Fred Aminga @faminga
Refurbished Sh22 billion Nairobi Inland Container Depot (ICD) project received the first consignment of containers delivered via the Standard Gauge Rail (SGR) yesterday.
The move ushers a new chapter for transportation of goods in the country hitherto characterised by heavy commercial vehicles which were prone to accidents and a slower metre-gauge rail. Its first cargo train carried 104 containers, which is almost equivalent to the trucks operating daily on the Mombasa-Nairobi highway.
The new development is set to arrest various concerns of cargo transporters between Mombasa and the mainland. Kenya Ports Authority head of ICDs Symon Wahome says the cargo facility will not only provide traders with cost relief for cargo transport but also save a lot of time. The SGR cargo services also cuts the transportation time from 24 hours to between eight and 10 hours.
Transporting a 20-feet container to Nairobi on truck costs between Sh65,000 to Sh80,000 depending on the weight of the cargo while the same weight fully loaded on board an SGR container will be transported at Sh49,500.
The depot boasts of seamless clearance, evacuation and movement of cargo to enhance operations of the shippers, freight forwarders and other stakeholders in the sector. In line with Vision 2030, the government plans to ensure such mega infrastructures spur economic growth since transport and infrastructure are considered key enablers of growth.
With the capacity to handle at least 17 passengers’ trains and 13 cargo freight daily which can ferry 130 containers per trip, the SGR can handle 1,690 containers on a daily basis.
Analysts, however, recon that for this project to be successful, the requisite last mile connectivity and connection to major road arteries must be well-coordinated to ensure faster evacuation and delivery of cargo into and out of the depot.

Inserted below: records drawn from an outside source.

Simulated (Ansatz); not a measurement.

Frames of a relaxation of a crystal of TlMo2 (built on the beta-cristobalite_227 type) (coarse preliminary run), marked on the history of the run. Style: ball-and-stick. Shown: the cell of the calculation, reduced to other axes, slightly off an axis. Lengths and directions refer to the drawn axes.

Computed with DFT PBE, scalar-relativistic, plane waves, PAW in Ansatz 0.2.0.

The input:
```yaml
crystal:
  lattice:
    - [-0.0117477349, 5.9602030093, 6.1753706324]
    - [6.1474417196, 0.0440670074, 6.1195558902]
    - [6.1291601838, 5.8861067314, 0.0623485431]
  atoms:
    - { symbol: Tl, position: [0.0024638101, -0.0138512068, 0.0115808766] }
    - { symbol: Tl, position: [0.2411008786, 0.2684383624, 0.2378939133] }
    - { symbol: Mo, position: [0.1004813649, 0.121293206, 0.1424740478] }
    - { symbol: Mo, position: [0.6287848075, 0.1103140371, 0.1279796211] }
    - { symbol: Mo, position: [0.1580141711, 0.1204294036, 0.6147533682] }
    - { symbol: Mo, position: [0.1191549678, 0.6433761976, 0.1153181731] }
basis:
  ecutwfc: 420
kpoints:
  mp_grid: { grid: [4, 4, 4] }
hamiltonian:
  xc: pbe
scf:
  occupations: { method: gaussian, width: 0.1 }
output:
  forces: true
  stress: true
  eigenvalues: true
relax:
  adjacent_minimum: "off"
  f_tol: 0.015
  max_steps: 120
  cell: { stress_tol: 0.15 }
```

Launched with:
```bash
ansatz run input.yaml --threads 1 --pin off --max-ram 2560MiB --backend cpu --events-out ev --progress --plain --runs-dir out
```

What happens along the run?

Apart from road network, John Kirimi, an independent analyst, says other challenges will crop up unless the concerned ministries and stakeholders put their act together. “For example, some cargo coming into bonded warehouses usually have big challenges, while others might have their duty paid in Mombasa. How these will be marshaled at the yard could be a nightmare,” he said.
Kirimi says that to make economic sense, the country must deepen manufacturing to ensure that the facility is busy with incoming and outgoing cargo. Latest reports from the Kenya National Bureau of Statistics indicate the country’s trade deficit widened in the third quarter driven by growth in the import bill of food and petroleum products.
Imports rose to Sh450.9 billion from Sh374.8 billion in the third quarter of 2016. “It is unfortunate that we do not appear to have weaned ourselves from the malady of value addition.
Half a century since independence we are still exporting goods like coffee and tea in raw format. This must change for us to be able to pay some of the bills arising from our mega infrastructure projects,” he said.